Jarrar is a recipient of the 2016 Anni and Heinrich Sussmann Award, which recognizes international artists who are committed to the ideals of democracy and antifascism. In 2017, Jarrar will be featured in the Trussardi Foundation’s “The Restless Earth,” a collective exhibition at the Triennale di Milano that coincides with the Venice Biennale.On Familiar Waters (2018) 0:07:42
On Familiar Waters
Originally extracted from film scenes revolving around a ship or the sea, the sentences—now an assembled voice-over—portray a city, drowned. Buildings, cars, motorcycles, people, dirt, cigarette butts, concrete, all overlap on one surface; that of water … that of the screen. The video is part of a larger set of works (comprising writing and photography) that explores and constructs spaces that are neither strictly flat nor deep, an intermediate dimension where the distinction between background and foreground disappears.
Rita Mahfouz was born in 1985. She received an MA in Visual Arts from the Lebanese Academy of Fine Arts (Alba), University of Balamand, in 2018; a BA in Music Composition from the Lebanese National Higher Conservatory of Music in 2016; and a Maîtrise in Film and Video Studies in 2008. She is the video maker of On Familiar Waters, 2018, and Graphic Composition on White Background, 2015; and the composer of Je chante pour passer le temps (2016), Ce soir je dîne à la maison (2014), and RAVENSCRYTOO (2013). She participated in “les 13e rencontres internationales de composition musicale de Cergy-Pontoise,” France, April 2014.
Paria (2015) 0:19:36
When a familiar man is found by the shore, his presence evokes a multitude of reactions. Lost on land, a woman takes him in for an evening with her family.

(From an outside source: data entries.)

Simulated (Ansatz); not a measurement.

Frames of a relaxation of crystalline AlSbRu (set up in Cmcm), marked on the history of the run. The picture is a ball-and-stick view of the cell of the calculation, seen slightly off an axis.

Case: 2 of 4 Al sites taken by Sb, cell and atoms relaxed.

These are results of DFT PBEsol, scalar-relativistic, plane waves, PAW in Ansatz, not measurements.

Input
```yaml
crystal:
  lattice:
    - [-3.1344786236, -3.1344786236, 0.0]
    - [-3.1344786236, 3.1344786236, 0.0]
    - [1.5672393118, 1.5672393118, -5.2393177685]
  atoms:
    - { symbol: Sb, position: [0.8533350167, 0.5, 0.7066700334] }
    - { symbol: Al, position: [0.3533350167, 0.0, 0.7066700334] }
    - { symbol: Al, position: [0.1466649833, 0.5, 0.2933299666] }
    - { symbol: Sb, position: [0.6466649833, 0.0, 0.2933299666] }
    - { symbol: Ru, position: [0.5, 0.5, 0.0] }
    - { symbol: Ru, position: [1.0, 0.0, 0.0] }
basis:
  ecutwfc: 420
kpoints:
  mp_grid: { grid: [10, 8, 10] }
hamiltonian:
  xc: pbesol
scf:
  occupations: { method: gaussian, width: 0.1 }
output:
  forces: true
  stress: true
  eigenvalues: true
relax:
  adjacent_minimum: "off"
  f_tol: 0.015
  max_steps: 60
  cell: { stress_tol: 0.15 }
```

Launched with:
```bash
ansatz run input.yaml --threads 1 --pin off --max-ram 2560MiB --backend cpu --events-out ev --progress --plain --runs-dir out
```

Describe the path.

Omar Elhamy is a director and editor who is interested in experimental methodologies and collaborative practices. Elhamy was born in Alexandria, Egypt where he started working in film in all its varied departments. He now lives between Montreal and Cairo where he continues to pursue his practice.
Sisyphe (2017) 0:12:48
In the desert, a man extracts stones and fossils from a mountain and breaks them. In his perpetual labor, he meditates upon life and death.
Born in 1979, Driss Aroussi is a French-Moroccan artist living and working in Marseille, France. The artistic work of Driss Aroussi is polysemic, borrowing several lines of research, navigating between experimentation and documentary form. In his practice he uses what allows to reproduce reality as photography, to grasp it as video. In recent years he has photographed construction sites, spending time with workers, sharing their daily lives, considering men, tools, objects and places. The real for him also bears the mark of work, the stigmata of its contradictions, the signs of the transformation that it operates on our reality.
With the film “Sisyphus” a new narrative dimension brings a poetic and complementary look at the body at work, humanity and the spaces of the daily work: the perpetual cycle of life.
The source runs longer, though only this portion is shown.